Glamorgan's one early success was to remove the nightwatchman, Steve Kirby, for a duck, not without a few verbals from Jones, the inevitable reaction to Kirby's own braggadocio. However, back came Matthew Wood, his left cheek stitched from the blow received from Jones on Tuesday evening, to join in another massive partnership with White. To Glamorgan's relief they settled for less than their 303 against Lancashire, 243 in 63 overs being quite enough for the suffering Welshmen.

The pitch was a fraction quicker than on the first day and the overnight showers left the outfield unaffected. The pair took 39 runs off Jones's opening five overs, Wood hooking his second ball for a massive six into the wooden benches. Yesterday's crowd, nearing 6,000, loved it, exuberantly applauding the 50s, the 100s and the partnership figures. White lifted Cosker into the pavilion balcony and the lunch interval brought a standing ovation.

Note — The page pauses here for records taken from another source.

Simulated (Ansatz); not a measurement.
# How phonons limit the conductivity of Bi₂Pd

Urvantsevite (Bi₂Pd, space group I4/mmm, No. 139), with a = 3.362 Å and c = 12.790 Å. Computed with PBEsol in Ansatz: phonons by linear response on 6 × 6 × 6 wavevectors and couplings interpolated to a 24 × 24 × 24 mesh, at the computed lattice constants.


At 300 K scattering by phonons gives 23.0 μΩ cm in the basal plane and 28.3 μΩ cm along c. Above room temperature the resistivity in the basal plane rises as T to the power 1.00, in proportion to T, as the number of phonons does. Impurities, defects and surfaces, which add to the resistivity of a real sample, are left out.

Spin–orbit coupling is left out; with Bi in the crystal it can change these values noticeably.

The stand was Yorkshire's third highest in the history of the ground when Cosker got a ball past both Wood's bat and his front pad to end an innings of 240 balls, including two sixes and 18 fours. Before mild-mannered Yorkshire members make polite enquiries of the committee as to why a man with nine centuries is still waiting for his county cap, the answer is that he will soon be presented one.

The Festival is always made complete by the Scalby High School Big Band and big it certainly is – six saxophones, seven trombones and nine trumpets plus rhythm. If they ever get to play Stan Kenton they'll blow down Trafalgar Square.